The fitted modes were sorted into three categories – nucleation, Aitken, and accumulation mode – based on their geometric mean diameter. In the case of three fitted modes, the modes were arranged based on geometric mean diameters, with one mode always being assigned to each category. In cases with one or two fitted modes, the assignment was primarily based on the mean diameter of the mode. Here a cut-off of 20 nm was used for the fitted geometric mean diameter to distinguish between nucleation and Aitken modes, and a cut-off of 100 nm was used to distinguish between Aitken and accumulation modes. Sometimes two fitted modes both fell within the same category. In such cases, the mode was assigned to categories based on the diameter. If both modes had diameters between 20 and 100 nm (1.7 % of the cases), the mode with a diameter farther from those cut-off points was assigned to be Aitken mode, and the other mode, depending on its diameter, was assigned to be nucleation or accumulation mode. If both modes had diameters larger than 100 nm (0.4 % of the cases), the mode with the larger diameter was assigned to accumulation mode and the mode with the smaller diameter to Aitken mode. There were no cases where both modes had diameters below 20 nm.

The time resolution of the measured size distributions, and consequently the fitted modes, varied between sites and ranged from 3 to 60 min. For further analysis, we calculated daily means for each fitted mode parameter (i.e. N, Dp, and σ). For the mean to be calculated, there had to be at least 50 % of measurements available for a day (i.e. 12 h of data).

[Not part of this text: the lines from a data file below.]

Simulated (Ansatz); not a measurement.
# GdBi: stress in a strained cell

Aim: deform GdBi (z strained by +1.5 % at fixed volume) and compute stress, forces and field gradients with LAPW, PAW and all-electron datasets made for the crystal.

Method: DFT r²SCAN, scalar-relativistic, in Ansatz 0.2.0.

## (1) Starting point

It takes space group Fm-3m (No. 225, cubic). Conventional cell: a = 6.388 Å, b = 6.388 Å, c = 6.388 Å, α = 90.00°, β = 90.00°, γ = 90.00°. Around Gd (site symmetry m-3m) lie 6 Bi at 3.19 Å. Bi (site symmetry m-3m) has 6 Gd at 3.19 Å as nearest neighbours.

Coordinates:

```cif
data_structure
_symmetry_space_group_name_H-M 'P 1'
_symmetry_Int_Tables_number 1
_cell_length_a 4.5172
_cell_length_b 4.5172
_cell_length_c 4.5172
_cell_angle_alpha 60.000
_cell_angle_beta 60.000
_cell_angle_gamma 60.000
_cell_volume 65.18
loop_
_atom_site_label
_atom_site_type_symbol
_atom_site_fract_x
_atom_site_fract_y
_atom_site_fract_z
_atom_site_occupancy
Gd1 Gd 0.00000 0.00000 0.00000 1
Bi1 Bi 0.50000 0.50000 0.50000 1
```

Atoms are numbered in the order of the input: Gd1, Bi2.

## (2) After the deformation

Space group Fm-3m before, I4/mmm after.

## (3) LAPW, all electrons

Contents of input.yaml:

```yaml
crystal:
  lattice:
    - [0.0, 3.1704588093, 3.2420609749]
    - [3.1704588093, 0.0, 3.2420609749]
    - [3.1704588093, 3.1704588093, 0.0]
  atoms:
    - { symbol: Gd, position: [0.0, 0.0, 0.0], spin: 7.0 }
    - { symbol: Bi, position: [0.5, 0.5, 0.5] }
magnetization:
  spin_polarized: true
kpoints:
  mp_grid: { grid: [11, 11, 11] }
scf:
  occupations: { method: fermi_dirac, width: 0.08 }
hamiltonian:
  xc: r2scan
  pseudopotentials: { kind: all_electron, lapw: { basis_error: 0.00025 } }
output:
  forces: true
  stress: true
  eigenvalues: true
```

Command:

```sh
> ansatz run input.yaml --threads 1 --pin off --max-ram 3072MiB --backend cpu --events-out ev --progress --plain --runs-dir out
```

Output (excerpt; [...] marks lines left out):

We further studied when a fraction of the different modes was missing at each site. The absence of a fitted mode at certain time points was dependent on the mode (nucleation, Aitken, or accumulation) and site. The absence was most probably caused by low concentrations of particles within the mode size range. The Aitken mode was most often present, and the nucleation mode was most often missing. Daily percentages of mode occurrence, i.e. in which fraction of measurements a certain mode was fitted for each day, for each measurement site are presented in Table 2 and Figs. S2 and S3. For Aitken and accumulation modes, the mode occurrence was more than 80 % for most of the days at all sites and was close to 100 % (i.e. mode was fitted for every observation) at most of the sites. For the nucleation mode, the mean mode occurrence was around 80 %; however, there are sites where the occurrence was much lower. This can be due to limitations of size distribution measurements for nucleation mode particles (size range starting from >10 nm) or lack of nucleation mode particles, e.g. due to meteorological or emission-related reasons. The latter is suggested by observations of nucleation occurrence in Fig. S2: urban sites had a reasonably high coverage also in the nucleation mode, whereas remote sites had days during which the nucleation mode was fitted for only a few or even zero measurement points per day. More detailed information about coverage as a function of month and hour of day is presented in Fig. S3. There were differences in nucleation mode coverage during a day and during a year, nucleation mode most often being fitted after midday. However, the patterns were not uniform for all the sites, and especially for Mace Head, the lower limit of the detected particle size most probably affected the results.

Table 2Daily median and mean coverage and the standard deviation of the coverage of the fitted nucleation, Aitken, and accumulation modes at measurement sites during the whole measurement time series.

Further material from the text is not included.